It is hard to imagine that Gordon Brown will stay as Prime Minister until the next UK General Election after the staggering defeat of Labour in the Glasgow East by-election last Thursday.
Despite the political trouble that the Government is in, most pundits (including me) thought that Labour would probably just hang on in Glasgow East. Instead, the Scottish National Party’s (SNP) John Mason triumphed on an almighty swing of 22.54 per cent, overturning a margin of more than 13,000 votes to hold the seat by a slim buffer of 365.
By-election results are perennially prone to overinterpretation, but the potential implications of Labour’s East Glasgow nadir are huge.

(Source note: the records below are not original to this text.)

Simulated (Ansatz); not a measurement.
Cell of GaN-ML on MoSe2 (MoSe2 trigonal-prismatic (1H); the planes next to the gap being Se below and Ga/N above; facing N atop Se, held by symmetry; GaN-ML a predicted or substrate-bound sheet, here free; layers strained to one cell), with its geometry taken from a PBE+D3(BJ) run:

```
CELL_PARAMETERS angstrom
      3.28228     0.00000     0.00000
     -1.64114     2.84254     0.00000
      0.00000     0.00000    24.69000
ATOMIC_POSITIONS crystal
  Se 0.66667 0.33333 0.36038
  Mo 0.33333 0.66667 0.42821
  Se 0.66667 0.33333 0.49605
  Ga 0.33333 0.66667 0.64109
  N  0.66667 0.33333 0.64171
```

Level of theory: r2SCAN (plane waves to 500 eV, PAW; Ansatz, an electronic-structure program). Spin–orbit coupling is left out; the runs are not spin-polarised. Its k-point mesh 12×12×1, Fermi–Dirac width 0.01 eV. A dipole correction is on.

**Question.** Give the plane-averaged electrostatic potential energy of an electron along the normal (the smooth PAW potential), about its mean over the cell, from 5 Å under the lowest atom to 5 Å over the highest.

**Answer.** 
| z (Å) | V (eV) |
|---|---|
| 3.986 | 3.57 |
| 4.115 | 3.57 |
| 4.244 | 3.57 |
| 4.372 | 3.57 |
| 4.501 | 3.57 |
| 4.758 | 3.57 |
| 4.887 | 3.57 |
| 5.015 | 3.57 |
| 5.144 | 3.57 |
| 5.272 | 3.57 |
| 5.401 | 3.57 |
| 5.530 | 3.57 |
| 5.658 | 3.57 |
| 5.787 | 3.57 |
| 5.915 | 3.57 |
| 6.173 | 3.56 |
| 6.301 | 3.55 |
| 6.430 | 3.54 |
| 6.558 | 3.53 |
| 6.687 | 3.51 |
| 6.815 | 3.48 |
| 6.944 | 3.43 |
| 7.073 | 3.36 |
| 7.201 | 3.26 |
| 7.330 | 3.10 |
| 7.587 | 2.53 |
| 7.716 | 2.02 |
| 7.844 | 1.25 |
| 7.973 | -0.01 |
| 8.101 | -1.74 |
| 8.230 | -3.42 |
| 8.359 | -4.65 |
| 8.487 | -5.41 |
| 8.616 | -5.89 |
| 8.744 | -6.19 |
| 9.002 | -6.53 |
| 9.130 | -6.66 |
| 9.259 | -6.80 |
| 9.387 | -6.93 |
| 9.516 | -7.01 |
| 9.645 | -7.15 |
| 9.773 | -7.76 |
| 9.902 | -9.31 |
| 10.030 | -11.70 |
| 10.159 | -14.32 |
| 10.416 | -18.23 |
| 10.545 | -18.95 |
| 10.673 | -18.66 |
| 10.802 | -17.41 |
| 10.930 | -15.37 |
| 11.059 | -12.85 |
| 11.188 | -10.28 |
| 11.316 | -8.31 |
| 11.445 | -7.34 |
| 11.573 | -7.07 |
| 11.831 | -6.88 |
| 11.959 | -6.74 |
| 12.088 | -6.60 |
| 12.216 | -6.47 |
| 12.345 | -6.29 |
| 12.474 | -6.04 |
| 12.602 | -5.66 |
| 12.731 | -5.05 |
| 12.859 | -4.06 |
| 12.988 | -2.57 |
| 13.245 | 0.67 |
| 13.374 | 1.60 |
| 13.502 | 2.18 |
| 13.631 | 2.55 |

Coming on the back of a string of electoral debacles for Labour, talk has quickly turned to possible leadership ultimatums, the identification of stalking horses and the potential of various challengers. On the weekend, the British media was aflame with conjecture about who might tap the PM on the shoulder. Nobody, it seems, thinks the Prime Minister is secure. The Times reported a two month deadline imposed on Brown. The Guardian quoted an anonymous former Labour Minister whose grim assessment was that, led by Brown, the party had become "unelectable everywhere, and that is untenable".
It is extraordinary that it has come to this, less than a year after a confident Brown was considering a snap election to secure a mandate in his own right after inheriting the top job from Tony Blair. Back then, it was Tory Leader David Cameron’s leadership that was in some doubt. Brown’s decision not to go to the polls last autumn must now rank as one of the greatest unforced political miscalculations in modern British political history. Since then, a variety of further political and policy errors – combined with the onset of economic woes – have created deep strife for the UK Government.
But it is the way that Labour is perceived to have responded to a changing economic climate that was the source of the disaster in Glasgow East. As the poorest sections of UK society have to do it increasingly tough, Brown has failed to cut through on what should be Labour’s strongest turf. The Labour Government is being eaten alive by an electorate that is moving to the left rather than the right on economic matters.
Bizarrely, on some issues David Cameron has even been able to attack the Labour Government from the left. The Tory leader did, however, revert to political type with his harsh words on a recent visit to Glasgow East.
As the economic winds blow colder, people are in the mood for government that is more inclined to intervene. Immediately after the result in Glasgow East was announced, the left Compass grouping within Labour called for just such an approach, to be signalled by a raft of fresh policies, led by a windfall tax on fuel companies. Yet there are no guarantees, even if UK Labour does engage in some remaking and heads for the social democratic high ground. In Andrew Rawnsley’s assessment in The Observer, "Gordon Brown is a leader the voters no longer want to have a conversation with". John Howard could tell the British PM how difficult it is if the electorate has simply stopped listening to you.
In contrast to Brown, the SNP are cock-a-hoop, with leader Alex Salmond declaring that no Scottish seat is safe for Labour. The primary aim of the SNP is "to take Scotland forward to independence". One by-election result falls far short of that aim, but the win hasn’t done the cause of tartan autonomy any harm.
Meanwhile, a hemisphere away, perhaps Prime Minister Kevin Rudd might pause for thought, because Glasgow East could be a premonition of future Australian elections. In power for less than a year, the ALP should learn from New Labour’s mistakes and ensure that it does not neglect the party’s base.
In Australia – as in the UK – Labor needs to appeal to a coalition of electoral interests to hold power. But climate change and the prevailing economic conditions mean that community sentiment is shifting to the left. Voters recognise that these are challenges that can only be met by the kind of stronger government action associated with social democracy. It’s the new political reality to which Brown – or his successor – must adapt in very short order.